The indicators tell a different story: very few women from the working-age population are covered for old-age benefits. Men are not doing well either when it comes to socioeconomic security. It is because the state is least concerned with the welfare and well-being of citizens across the life cycle. Despite provisions made in the Constitution (Article 38), the government has failed to extend socioeconomic security to all. Pakistan has ratified only one, out of nine, ILO conventions and recommendations related to social security.
The state ignores citizens’ welfare.
The country’s social protection system comprises three types of schemes — social security/social insurance (eg EOBI, WWF — the pension and workers welfare fund respectively), social assistance for the poor (eg zakat, Benazir Income Support Programme) and labour market programmes (public works programmes).

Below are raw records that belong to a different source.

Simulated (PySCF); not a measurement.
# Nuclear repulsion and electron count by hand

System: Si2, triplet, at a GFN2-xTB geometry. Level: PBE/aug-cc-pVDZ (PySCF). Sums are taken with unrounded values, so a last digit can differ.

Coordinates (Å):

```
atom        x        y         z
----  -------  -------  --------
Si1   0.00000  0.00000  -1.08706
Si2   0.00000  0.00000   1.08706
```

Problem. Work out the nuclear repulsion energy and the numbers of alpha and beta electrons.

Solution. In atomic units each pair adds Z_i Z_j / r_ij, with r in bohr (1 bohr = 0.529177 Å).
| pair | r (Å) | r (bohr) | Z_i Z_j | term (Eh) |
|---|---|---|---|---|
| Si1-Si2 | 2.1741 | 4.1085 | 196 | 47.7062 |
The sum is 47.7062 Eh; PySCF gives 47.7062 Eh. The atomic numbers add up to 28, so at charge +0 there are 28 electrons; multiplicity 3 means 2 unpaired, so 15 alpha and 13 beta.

According to the ILO Social Protection Report 2017-2019 released late last month, Pakistan spends a measly 0.2 per cent of its GDP on social protection. The coverage for social protection in Pakistan is just 2.3pc of the total population of older persons, compared to 24.1pc in India; 25.2pc in Sri Lanka; 33.4pc in Bangladesh and 62.5pc in Nepal. This stark contrast with neighbouring and regional countries shows a deep flaw in our socioeconomic policies.
Though Pakistan started off with the rights-based approach for social protection and put in place the contributory schemes for employees’ benefits and old-age pension, over the decades, the social protection policy has completely veered towards assistance to the marginalised through non-contributory, tax-financed benefits.
The latest policy document fails to clearly define social protection and, instead, emphasises marginality. In Vision 2025, social protection is defined as a “means of strengthening marginalised people’s capabilities to mitigate and manage their risk and vulnerability”.
Apart from pension schemes for government employees and army personnel, the coverage of contributory social welfare schemes for workers remains limited to a minuscule segment of registered employees in the formal sector. The EOBI, as of today, has only 0.58 million beneficiaries out of the 61.04m civilian labour force. The majority of the workforce — agricultural workers, informal sector workers, domestic workers and home-based workers — are excluded from these schemes.
The government has committed to establishing a national social protection framework that “will harmonise federal and provincial level policies and programmes”, yet there is nothing tangible. Despite political autonomy and space after devolution, the provinces have not steered citizens’ welfare systems away from the rhetoric of ‘poverty eradication’.
The Punjab Social Protection Authority, established in 2015, formulated a social protection policy draft in 2016 with the help of ADB. It identifies ‘vulnerable groups’ and comprises 29 initiatives, but falls short of making the existing employment benefits schemes inclusive of the informal sector. Sindh instituted a steering committee in 2015 to formulate social protection policy. The committee does not have labour representation. The unresolved conflict between the provinces and the centre on devolution of the EOBI and WWF reflects poorly on the government’s intentions regarding citizens’ welfare.
According to an ADB report in 2012, social protection expenditure in Pakistan is dominated by spending on social insurance which accounts for 77.4pc of all social protection expenditure. Social assistance schemes get 19.9pc and 2.8pc is allocated to labour market programmes. “Most of the expenditure is spent on insurance and healthcare for government and formal-sector employees and army personnel … Given the large size of the military … it is not surprising that government pension schemes account for the largest proportion of social protection programme expenditures in Pakistan,” the report says.
Social security is a human right and the welfare and well-being of all citizens in all the stages of life is essential. Pakistan has in place social protection mechanisms which are in urgent need of reform. Expenditure on social protection should be raised to 2pc of GDP. Coverage of social insurance schemes must extend to informal sectors, inclusive of agriculture. Federal-provincial wrangling over EOBI and WWF must be resolved judiciously and in the interest of workers of all provinces. Social protection schemes and programmes need to be rid of corruption, political interference and mismanagement for effective service delivery.
The writer is a researcher in the development sector.